Anatomy of an array

Introduction

As explained in the Preface_, you should have a basic experience with NumPy to read this book. If this is not the case, you’d better start with a beginner tutorial before coming back here. Consequently I’ll only give here a quick reminder on the basic anatomy of NumPy arrays, especially regarding the memory layout, view, copy and the data type. They are critical notions to understand if you want your computation to benefit from NumPy philosophy.
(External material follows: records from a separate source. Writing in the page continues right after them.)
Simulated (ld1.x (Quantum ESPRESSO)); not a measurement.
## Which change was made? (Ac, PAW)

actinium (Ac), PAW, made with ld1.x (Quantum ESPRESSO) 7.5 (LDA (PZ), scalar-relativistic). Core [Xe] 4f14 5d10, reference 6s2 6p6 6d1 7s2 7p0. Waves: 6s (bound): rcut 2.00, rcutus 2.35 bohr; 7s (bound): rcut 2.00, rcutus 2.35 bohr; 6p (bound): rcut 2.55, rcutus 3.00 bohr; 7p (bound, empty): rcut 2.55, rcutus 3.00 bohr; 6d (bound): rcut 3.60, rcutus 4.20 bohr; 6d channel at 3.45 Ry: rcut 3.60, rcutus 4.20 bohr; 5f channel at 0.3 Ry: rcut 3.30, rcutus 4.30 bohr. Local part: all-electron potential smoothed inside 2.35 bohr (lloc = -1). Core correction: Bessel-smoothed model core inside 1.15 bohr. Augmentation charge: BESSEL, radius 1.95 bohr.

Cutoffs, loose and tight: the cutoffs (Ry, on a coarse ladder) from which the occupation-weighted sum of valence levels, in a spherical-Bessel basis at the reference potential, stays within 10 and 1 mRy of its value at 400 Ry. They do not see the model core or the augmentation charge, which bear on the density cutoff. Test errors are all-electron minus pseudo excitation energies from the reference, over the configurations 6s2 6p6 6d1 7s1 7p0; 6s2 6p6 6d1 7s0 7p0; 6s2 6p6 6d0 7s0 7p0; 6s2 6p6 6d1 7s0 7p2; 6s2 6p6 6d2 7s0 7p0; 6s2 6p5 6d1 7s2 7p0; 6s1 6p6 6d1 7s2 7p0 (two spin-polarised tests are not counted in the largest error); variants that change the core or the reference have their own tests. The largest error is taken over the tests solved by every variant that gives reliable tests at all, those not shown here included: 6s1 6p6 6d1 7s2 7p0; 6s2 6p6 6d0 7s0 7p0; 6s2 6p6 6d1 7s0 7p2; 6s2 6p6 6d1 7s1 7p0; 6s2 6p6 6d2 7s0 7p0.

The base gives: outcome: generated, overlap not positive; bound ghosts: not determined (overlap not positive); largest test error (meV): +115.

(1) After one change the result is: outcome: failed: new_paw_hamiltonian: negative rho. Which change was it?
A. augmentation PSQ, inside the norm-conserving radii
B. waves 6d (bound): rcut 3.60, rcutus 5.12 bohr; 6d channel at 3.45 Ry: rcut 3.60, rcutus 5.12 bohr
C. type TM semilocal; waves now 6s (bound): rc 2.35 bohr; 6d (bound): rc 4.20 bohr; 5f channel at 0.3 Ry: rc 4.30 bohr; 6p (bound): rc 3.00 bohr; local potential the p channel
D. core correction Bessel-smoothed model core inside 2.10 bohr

Let’s consider a simple example where we want to clear all the values from an array which has the dtype np.float32. How does one write it to maximize speed? The below syntax is rather obvious (at least for those familiar with NumPy) but the above question asks to find the fastest operation.

>>> Z = np.ones(4*1000000, np.float32)
>>> Z[...] = 0

If you look more closely at both the dtype and the size of the array, you can observe that this array can be casted (i.e. viewed) into many other “compatible” data types. By compatible, I mean that Z.size * Z.itemsize can be divided by the new dtype itemsize.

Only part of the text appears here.